Big data is a very interesting field of research with a lot of industry potential for production-ready applications. Since the field is relatively new, there is enough room for innovation. In fact, big data can be seen everywhere: mouse clicks on an e-commerce website, customer preferences in a shop, intrusion detection, log patterns, and so on. Most small companies seem to be unaware of the potential information hidden in their data streams, due to the technicalities and the novelty of the research field (for example, lack of easy-to-use tools).
Data stream mining is a complex matter that requires skills to obtain best performances and best predictions. In fact, a common problem of data stream mining is the fact that the “underlying data distribution of newly arrived data may appear differently than the old one in the real world.” Basically, the underlying (predicted) model changes in unforeseen ways (for example, a customer in a shop changes his behavior due to new advertisements, promotions, and so on). This is the concept-drift phenomenon, an issue that may deteriorate the model prediction accuracy over time.
Concept-drift detection techniques have been proposed, for example, re-training, change-detection tests, and decision trees. The latter, decision trees, are widely used data classification techniques. Decision trees are distinguished in two categories: multi-tree and single-tree algorithms. Decision trees contain instances of the data classifications and their properties. The predicate that is associated with a node is called the split-condition.

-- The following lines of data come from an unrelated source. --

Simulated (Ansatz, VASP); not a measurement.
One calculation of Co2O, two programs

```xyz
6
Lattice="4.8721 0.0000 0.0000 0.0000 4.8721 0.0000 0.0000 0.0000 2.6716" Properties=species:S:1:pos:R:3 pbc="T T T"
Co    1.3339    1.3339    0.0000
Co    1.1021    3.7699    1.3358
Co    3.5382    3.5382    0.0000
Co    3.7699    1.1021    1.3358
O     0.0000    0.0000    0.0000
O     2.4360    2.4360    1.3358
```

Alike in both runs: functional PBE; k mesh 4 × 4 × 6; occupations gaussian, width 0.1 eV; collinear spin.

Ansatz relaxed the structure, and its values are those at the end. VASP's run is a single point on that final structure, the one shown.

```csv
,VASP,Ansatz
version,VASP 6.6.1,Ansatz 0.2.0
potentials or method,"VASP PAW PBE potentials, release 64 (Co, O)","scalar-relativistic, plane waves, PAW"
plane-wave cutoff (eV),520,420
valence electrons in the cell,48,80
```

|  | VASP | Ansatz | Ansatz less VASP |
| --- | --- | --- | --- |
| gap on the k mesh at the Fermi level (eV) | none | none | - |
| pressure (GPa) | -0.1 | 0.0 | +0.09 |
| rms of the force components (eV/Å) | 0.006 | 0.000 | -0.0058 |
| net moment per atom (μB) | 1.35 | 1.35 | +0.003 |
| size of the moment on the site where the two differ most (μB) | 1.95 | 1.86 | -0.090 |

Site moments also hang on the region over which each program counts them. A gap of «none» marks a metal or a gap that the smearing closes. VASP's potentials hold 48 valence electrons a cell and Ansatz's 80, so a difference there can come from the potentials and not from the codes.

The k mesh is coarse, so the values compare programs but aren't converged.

The authors propose a single tree with an optimized node-splitting mechanism to detect the concept-drift: iOVFDT. They performed experiments with publicly available datasets (for example, the MOA [1]) to compare the performance of the new method with other algorithms: in fact, the evaluation of the results over iOVFDT shows that it obtains better accuracy and uses less memory. Of course, in intelligent systems, such comparisons vary from context to context. Due to this comparison, this paper contains useful pointers that can be used in both industrial and research innovation.